“A laboratory for the working out of an elementary and secondary curriculum which shall eliminate obsolete material and endeavor to work up in usable form material adapted to the needs of modern living.”
That was the board of Abraham Flexner’s Lincoln School In New York in 1916, as quoted in Lawrence Cremin’s most excellent book The Transformation of the School. As one who has promoted the use of “modern” learning and schooling, I love the word choice. And I love the sentiment, especially the stuff about obsolete material.
A couple of weeks ago, a bit of a Twitter debate erupted when I linked to this piece about Roger Schank where he says:
“In fact, we should not be teaching kids anything. Nobody remembers what they were told. Parents don’t ‘teach’; they discuss things with their children.” He says we should get over the idea that schools are supposed to teach. The basic idea should be to make children think clearly and any good teacher can do that.
To me, that’s much of what “modern living” requires at any time, but especially now. Thinking clearly. Solving problems that matter. Being curious. Making stuff. Co-operating and working with others. It does not require “learning” obsolete material that will be forgotten as soon as the test is over, which accounts for the vast majority of what we teach kids in schools.
So when Flexner set out to create a school for modern living, what did he do? He:
“built a curriculum around “units of work”that would reorganize traditional subject matter into forms taking fuller account of the development of children and the changing needs of adult life.”
So, first and second graders built a play city as they studied community life. Third graders studied boats. Fourth grade worked on foods while fifth graders took on land transportation. Sixth graders studied books through the ages. In high school, seventh graders took on “man and his environment,” while the eighth grade studied “living in a power age.” Then it was “ancient and modern cultures” and finally, “living in contemporary America.” In other words, no disciplines per say. Projects. Problems.
If you want a sense of what was learned in these “units of work,” see this enlargement of the photo below outlining the 4th grade boats work.

And this:
“Each of the units was broadly enough conceived so that different children could concentrate on different aspects depending on their own interests and the teacher’s sense of their pedagogical needs; each of the units called for widely diverse student activities; and each of the units sought to deal in depth with some crucial aspect of contemporary civilization.”
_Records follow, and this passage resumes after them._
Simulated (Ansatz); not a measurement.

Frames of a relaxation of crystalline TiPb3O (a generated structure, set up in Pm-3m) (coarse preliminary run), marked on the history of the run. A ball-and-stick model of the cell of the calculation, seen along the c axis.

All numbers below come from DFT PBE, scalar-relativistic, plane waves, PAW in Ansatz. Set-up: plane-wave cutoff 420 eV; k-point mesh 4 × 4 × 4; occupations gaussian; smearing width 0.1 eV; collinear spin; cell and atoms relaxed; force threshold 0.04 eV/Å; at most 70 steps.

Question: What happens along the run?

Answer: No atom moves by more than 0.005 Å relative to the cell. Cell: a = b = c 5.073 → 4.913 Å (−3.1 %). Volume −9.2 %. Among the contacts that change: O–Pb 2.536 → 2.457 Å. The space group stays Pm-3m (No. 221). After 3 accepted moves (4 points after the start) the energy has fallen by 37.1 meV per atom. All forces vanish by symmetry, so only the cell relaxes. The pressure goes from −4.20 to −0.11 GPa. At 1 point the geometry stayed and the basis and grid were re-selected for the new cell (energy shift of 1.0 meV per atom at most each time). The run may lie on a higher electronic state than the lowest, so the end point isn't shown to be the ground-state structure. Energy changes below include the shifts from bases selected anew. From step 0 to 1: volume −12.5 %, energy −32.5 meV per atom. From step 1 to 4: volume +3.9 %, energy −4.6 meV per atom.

So don’t miss it: Not every child learned the same thing. And the outcome was that Lincoln students scored as well or above their peers on comparison tests and did better than their peers in college.
“At public school they jam facts into you,” one student insisted. “Here you really learn something.”
It wasn’t perfect, of course. But the Lincoln school makes a powerful point, I think. We’re not limited to the traditional structures if we believe other architectures of learning might work more effectively for kids.